The links between accessibility and search marketing are frequently explored: creating a universally accessible website has a number of significant benefits for search marketing. After all, many of the features which make a website accessible (using text instead of images, ensuring the ability of non-visual tools to fully access content, etc.) are also characteristics of a website which has been optimized for search.

However, there’s a huge difference between search engine optimization and search engine friendly. What most accessible developers create are search engine friendly sites, not optimized sites.

Stoney de Geyter wrote on this issue from a search marketing perspective at Search Engine Guide today, commenting that:

A good developer can do that job well, but mostly they do it to function for the user, not perform for the search engines.

This is very true, and it absolutely describes the kind of development I focus on. I do have a pretty extensive knowledge of search engine optimization, and absolutely incorporate aspects of optimization when I develop a website. However, what I’m actually creating is a search friendly document.

5 Differences between Optimized and Friendly

1. An Optimized page has carefully researched and tested page titles and descriptions which perform well in search engines. A Friendly page has well-written unique page titles and descriptions which explain the page simply and accurately.

2. An Optimized page has content carefully written to incorporate key phrases which, on the basis of research, will help the site convert search visitors better. A Friendly page has content which has been carefully written to be clear and understandable to the widest possible range of people.

3. An Optimized page is designed to influence visitors to follow navigation paths which drive them to accomplish conversion tasks: sales, registrations, or sales queries. A Friendly page has made certain that all navigation paths are followable by a search engine to make certain that all important pages can be indexed.

4. An Optimized site is the product of months or years of research into what provides the best results for search visits and conversions combined. A Friendly site is the product of a development process which has taken all the technological issues which could reduce search relevance into consideration: robots.txt, correctly formatted redirects, etc.

5. An Optimized site is the result of extensive research. It requires a statistical basis which keeps track of user behavior. A Friendly site is the result of technical expertise which takes into careful consideration the many issues which can get in the way of optimization.

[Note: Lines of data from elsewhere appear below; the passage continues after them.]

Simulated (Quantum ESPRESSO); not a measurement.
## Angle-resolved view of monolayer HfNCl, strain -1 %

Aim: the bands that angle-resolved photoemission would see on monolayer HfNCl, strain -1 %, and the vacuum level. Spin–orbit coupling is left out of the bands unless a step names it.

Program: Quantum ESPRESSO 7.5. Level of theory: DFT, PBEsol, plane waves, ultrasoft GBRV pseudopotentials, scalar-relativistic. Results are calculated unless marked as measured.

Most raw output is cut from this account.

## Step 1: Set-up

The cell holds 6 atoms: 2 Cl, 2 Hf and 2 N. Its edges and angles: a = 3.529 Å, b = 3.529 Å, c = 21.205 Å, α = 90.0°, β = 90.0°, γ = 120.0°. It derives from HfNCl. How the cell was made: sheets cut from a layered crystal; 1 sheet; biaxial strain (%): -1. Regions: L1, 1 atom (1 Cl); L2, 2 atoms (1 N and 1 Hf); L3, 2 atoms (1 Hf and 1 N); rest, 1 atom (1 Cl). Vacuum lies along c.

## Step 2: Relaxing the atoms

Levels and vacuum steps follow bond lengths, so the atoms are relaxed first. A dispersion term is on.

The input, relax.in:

These are crucial distinguishing points. As an accessible web designer, I make a point to prepare a website which is search engine friendly. It is not part of the process to optimize the site, however. That is a separate, long-term task which, although it depends on “friendly” web construction, is ultimately based on statistics. Accessible or search-friendly design, while influenced by existing knowledge of what helps optimize a website, is based on criteria concerning the ability of users (or devices) to access the site.